Taher’s execution a cold-blooded assassination: HC

 

The High Court on Monday made public its full verdict that declared the 1976 court-martial of Col Abu Taher “illegal and unconstitutional” and his execution a “cold-blooded assassination.”

The court also ordered formation of a high-powered probe committee to unveil the whole truth: “Ziaur Rahman had a direct role in killing Bangabandhu and 2,000-3,000 freedom fighters.” Retired judges, journalists, jurists must be on the committee, says the verdict.

The bench of Justice AHM Shamsuddin Chowdhury Manik and Justice Sheikh M Jakir Hossain gave the verdict on March 22, 2011 upon a petition challenging the legality of the camera trial and execution of Col Taher.

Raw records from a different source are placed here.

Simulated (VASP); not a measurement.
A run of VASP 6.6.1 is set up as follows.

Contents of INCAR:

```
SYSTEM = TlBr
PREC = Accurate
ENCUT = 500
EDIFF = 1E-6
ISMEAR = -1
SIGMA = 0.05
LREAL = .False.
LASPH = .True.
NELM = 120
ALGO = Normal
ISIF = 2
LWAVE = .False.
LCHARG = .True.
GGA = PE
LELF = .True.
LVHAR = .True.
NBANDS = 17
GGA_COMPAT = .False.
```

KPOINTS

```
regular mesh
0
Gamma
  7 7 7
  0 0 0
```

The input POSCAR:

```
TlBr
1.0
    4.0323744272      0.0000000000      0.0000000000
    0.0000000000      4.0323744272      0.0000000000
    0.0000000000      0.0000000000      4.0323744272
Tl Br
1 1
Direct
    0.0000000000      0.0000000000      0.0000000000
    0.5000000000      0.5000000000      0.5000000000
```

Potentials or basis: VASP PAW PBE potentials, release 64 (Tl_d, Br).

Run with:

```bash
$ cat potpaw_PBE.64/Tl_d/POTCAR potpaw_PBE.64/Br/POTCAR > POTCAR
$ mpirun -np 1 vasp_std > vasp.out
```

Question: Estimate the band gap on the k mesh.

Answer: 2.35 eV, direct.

Taher’s wife Lutfa Taher, his brother Professor Anwar Hossain, now Jahangirnagar University vice-chancellor, and Fatema Yusuf, wife of Taher’s brother Yusuf Ali Khan, on August 22, 2010 filed the writ petition.

The next day, the HC issued a rule upon the government to explain why the Martial Law Regulations under which Col Taher was executed should not be declared “illegal and unconstitutional.”

“Taher’s so-called execution was actually a cold-blooded murder by none other than Ziaur Rahman,” the HC said in its verdict.

Col Taher, a sector commander of the Liberation War in 1971, was tried in secret inside Dhaka Central Jail on July 17, 1976 on a charge of high treason. He was executed on July 21. Sixteen other political leaders were also tried on the same charges and sentenced to various jail terms.

He was hanged at the climax of a topsy-turvy amid coups and counter-coups since August 15, 1975.

It comes as another legal measure for a reversal of Bangladesh’s post-August 15 political chronicles as the court verdict also made a flashback on the assassination of independence leader Bangabandhu Sheikh Mujibur Rahman along with most members of his family.

Col Taher was a leader of the November 7 “sepoy-people” uprising that eventually saved Gen Ziaur Rahman from captivity and put into power while led Col Taher onto the gallows.

The court says Col Taher and his “comrades-in-arms” JSD leader Hasanul Huq Inu MP, Mahmudur Rahman Manna and Major Ziauddin – all of them – should be hailed as “patriot” instead of “traitor.”

And Col Taher must be accorded honour of a “martyr”. These people were not with Ziaur Rahman’s “autocratic” way rather they stood against his decisions, says the verdict, with regard to the November 3 and November 7 episodes in 1975.

Before coming to the crucial conclusions, the court had examined submissions by the state side, a judge of the trial court, plaintiffs and witnesses who include a foreign journalist who was a watcher on the tumultuous developments in the country’s political scenario at the time.   

Journalist Lawrence Lifschultz of the United States, who had covered the episodes in Dhaka as the correspondent of the Far Eastern Economic Review, testified in writing from his diary and extempore before the court.

He implicated Gen Zia, who later became president of Bangladesh, on both counts: August 15, 1975 carnage and 1976 military trial and execution of Col Taher.                

And the HC verdict from the two-judge bench resonates with the observations made in the submission by Lifschultz. “Colonel Taher’s killing was a tragic episode in our history and human rights violation in South Asia.”

About the military trial process, the court in the verdict observed: “It was a melodrama, it was a fiction.”

The court ruled that none other than Ziaur Rahman was involved in the “so-called” trial and execution.

Gen Zia, the ex-army chief-turned-president and founder of BNP, in his turn, was assassinated on May 30, 1981.      

On this score, the court said, “It is unfortunate that Ziaur Rahman is no more alive to face a murder case, but as the magistrate of the tribunal, Abdul Ali, the abetter in the killing, is still alive. The court orders the authority concerned to file a murder case against him.

“A criminal case procedure does not consider whether the offence done at the direction of higher authority or on necessity. In this consideration only the punishment can be scaled down,” judges said in the verdict about the magistrate of the trial court.

The court went on denouncing Zia’s role: “Ziaur Rahman wanted to erase the memories of liberation. He introduced religion-based politics replacing secularism. He established a children’s park on the place where the Pakistani army surrendered after fall in the liberation war. He rehabilitated the killers of Bangabandhu and put them in powerful positions. Media, in his regime, were not allowed to use words like razakar and Pakistani occupation force.”